Why Write About Presidents?
When I was in elementary school, I can remember these cumbersome children’s books, each about a different president, in the school library. I was fascinated by these men with funny faces, wigs and beards. I remember learning about George Washington and Abraham Lincoln, but there were all these other men left to a list in the appendix of the Social Studies book (the appendix was always more interesting to me than the actual textbook). And their look, the way they held themselves, the way they were portrayed in paintings and pictures, seemed to already speak volumes about what these men must have been like.
I’ve always liked to fill in the blanks of stories in my head. I wonder what a person’s story is. If I only hear one side of a phone conversation, my mind begins to fill in what the person on the other side is saying (and it’s usually more entertaining than what is actually being said). I wonder about what life actually was like for people in the past. History has always been a glorious playground in my mind. It is an infinite sandbox for me wander in and play with.

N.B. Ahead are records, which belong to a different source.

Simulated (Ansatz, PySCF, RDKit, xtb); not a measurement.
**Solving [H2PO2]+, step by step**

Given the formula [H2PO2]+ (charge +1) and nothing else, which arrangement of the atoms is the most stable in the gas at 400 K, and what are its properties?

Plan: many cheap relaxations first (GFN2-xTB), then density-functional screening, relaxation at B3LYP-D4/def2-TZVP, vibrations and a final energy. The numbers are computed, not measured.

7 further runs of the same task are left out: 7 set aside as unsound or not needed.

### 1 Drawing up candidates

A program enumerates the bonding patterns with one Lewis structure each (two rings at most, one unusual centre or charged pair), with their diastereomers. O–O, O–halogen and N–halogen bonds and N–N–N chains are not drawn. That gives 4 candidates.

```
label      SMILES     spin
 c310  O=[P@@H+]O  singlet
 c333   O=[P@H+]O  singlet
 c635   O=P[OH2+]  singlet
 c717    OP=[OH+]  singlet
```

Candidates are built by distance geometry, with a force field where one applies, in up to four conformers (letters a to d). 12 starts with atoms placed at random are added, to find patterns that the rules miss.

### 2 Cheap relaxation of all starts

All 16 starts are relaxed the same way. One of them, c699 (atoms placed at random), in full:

American history in particular is really interesting to me, not only because it is my heritage, but it is so relatively recent in the grand scheme of history. It is filled with legends and myths of our own making that proceed the Enlightenment, so we Americans have convinced ourselves our myths are more real than say English myths of King Arthur, or Babylonians and Gilgamesh. Our myths are not the stories of privilege and prestige (at least not starting out). Our heroes are heroes of the people. They make a name for themselves by what they do, not who they are. The typical American hero is the lone gunman (portrayed by Clint Eastwood) who usually does not have a name, and comes in and solves a problem for the oppressed people. While Westerns are not as popular as they used to be, the ideal American hero has not diminished in popularity. We Americans love the lone gunman (sometimes it’s a group of lone gunmans) in our stories, in our politics, in the way we choose to see the world. And in how we interpret our own history.
This is why we love stories about Washington, a general who won the Revolution (even though he led armies of thousands, and had significant help from others, we still think he won the Revolution), who came out of retirement to become president, and then left the presidency to return to farming. Or Lincoln who grew up in a log cabin, did his homework on a shovel (how did that work?), became a country lawyer known for his honesty, wit, and good ol’ country wisdom, and eventually became president in one of the most trying times of our country’s existence. These are true stories, but even the way we choose to relate them to ourselves and our children betrays what we see as truly valuable. They embody the American myth, and we continue to propagate it in the stories we tell of them.
This is not a criticism. Far from it. It’s just an observation.
We don’t tell these stories only about Presidents. We tell them about explorers, soldiers, artists, businessmen, activists. We’ll even insert it into the “ordinary” lives of the stay-at-home mom, or 9-5 worker. Their individual contributions, their tenacity in the face of overwhelming odds, their intentions to sacrifice to make a better life for others. We Americans love this. We tell stories about ourselves in this manner, and our ideal leaders follow this mold.
So, while Presidents are not the only figures in the American myth that follow this pattern, they are figures of the American ideal, which makes them (in our minds) bigger than ordinary men (King Arthur or Gilgamesh, anyone?). And we judge the legacy of individual Presidents oftentimes not on how closely they adhered to the strict legal definitions of the law, but how closely they adhered to our ideals as Americans.
This is what makes Franklin Pierce so interesting. He’s a president from history most of us know practically nothing about, but since he was a president, as Americans we have an innate sense about what he should have been. That gives a lot of room in telling a story about expectations and subverting expectations. Stories about U.S. Presidents become explorations about what it means to be a leader and an American. Can we really do it all ourselves? Are these people we idolize lone gunman (like we want to believe they were), or were they something more real?